The Importance of HARC

By Rick Williamson

I know from being at the HARC meetings on the Romeo’s Restaurant sign applications a couple of years ago, how intricate and often tedious it can be for everyone concerned. And the HARC folks usually get all the flack for it while the applicants get all the sympathy for being “victimized” and city staff gets a mere slap on the wrist, if even that, for misinterpreting the applicable UDC laws.

But as is well known by followers of HARC hearings, and after looking at these signage issues from multiple viewpoints over multiple years, the HARC body is almost always the steady hand of reasoned conclusions in these matters.  They deserve all the credit we can heap upon them for the commendable job they do (without pay), the confounding criticism they endure (without relenting), and the frustrating extra work they often must do to straighten out predicaments caused by other’s ignorance or laziness (without complaint).

Our downtown is one of the biggest and best preservation gems in central Texas and nationally recognized for it.  So preserving the heritage and early nineteenth century integrity of our Old Town district is essential to the health and prosperity of Georgetown.  Surely people can appreciate that such a precious and valuable asset as this deserves to be wrapped in a protective coat of laws and procedures for any proposed changes.  It only stands to reason that proposed changes require a serious study and understanding of those protections along with purposely measured steps for enacting any modifications or definitions of existing code.

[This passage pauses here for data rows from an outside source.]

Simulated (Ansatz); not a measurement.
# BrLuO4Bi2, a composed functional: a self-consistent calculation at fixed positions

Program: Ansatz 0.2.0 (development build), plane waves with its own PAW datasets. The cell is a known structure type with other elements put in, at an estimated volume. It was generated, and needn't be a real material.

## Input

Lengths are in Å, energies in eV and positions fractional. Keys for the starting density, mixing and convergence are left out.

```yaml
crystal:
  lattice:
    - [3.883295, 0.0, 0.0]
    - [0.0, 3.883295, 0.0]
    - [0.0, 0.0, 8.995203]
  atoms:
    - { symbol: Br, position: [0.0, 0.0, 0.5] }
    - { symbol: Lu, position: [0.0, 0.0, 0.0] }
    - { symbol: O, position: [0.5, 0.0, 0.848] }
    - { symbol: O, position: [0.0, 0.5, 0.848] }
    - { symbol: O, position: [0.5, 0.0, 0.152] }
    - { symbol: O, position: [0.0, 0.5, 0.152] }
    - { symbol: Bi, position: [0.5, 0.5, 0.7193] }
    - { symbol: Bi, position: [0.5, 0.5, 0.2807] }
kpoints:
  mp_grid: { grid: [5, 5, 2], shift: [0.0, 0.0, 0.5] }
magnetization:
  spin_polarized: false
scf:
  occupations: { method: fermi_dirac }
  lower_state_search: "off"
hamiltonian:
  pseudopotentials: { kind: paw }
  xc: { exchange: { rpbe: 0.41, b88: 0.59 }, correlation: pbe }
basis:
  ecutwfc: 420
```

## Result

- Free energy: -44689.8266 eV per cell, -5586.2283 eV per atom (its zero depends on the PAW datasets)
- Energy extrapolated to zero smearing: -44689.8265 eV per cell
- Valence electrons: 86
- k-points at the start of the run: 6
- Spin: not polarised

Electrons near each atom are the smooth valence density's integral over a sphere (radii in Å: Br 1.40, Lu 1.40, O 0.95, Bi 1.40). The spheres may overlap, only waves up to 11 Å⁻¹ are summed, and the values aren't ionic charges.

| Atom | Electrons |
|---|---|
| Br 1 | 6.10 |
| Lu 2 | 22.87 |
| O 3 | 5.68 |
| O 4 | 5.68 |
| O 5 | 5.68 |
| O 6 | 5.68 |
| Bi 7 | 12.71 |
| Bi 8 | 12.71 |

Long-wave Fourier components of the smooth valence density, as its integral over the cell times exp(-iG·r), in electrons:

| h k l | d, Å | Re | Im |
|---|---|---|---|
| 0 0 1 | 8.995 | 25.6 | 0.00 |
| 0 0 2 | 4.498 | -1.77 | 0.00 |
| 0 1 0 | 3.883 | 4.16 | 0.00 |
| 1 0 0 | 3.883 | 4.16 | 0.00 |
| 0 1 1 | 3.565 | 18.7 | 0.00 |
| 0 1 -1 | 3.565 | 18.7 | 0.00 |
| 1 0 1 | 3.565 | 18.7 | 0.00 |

Consequently, the perceived “complicated” nature of the matters that HARC must review and try to resolve in everyone’s best interest – but primarily in the interest of Old Town preservationism – should not be taken as a personal attack on any given applicant.  The UDC definitions, ordinances, and laws were not designed around the personal wants and wishes of the applicants.   They were designed by, for, and about the preservation of Old Town.  And the assaults that happen are not initiated by HARC against an applicant,they are most often initiated by unrelenting modernizations of our world upon the vulnerability of our precious downtown.

Most modification requests by an applicant – such as a new type of sign configured in some new kind of fashion, or material, or position, or attachment, or whatever – is another attack on what presently exists.  So each such request must first be reviewed in the overall context of what it will do the integrity and preservation of what presently exists, and then also evaluated for what possible precedence it will set for future attacks, encroachments, and erosions of what presently exists.  Otherwise, the gem we enjoy today might well disappear in a slow death of cascading modifications right before our eyes.

So here’s the bottom line. Either an applicant accepts and understands this basic reality of reason about what HARC is there for, and why it’s crucial for everyone’s ultimate benefit that HARC is thankfully doing what it does, or they should look elsewhere in Georgetown to live, or operate a business, or invest in property. Simple as that.

Same goes for our City Staff and  City Council too, by the way.  Everyone needs realize the reality about HARC’s necessary function as our city’s authoritative body of knowledgeable decision making in these application matters.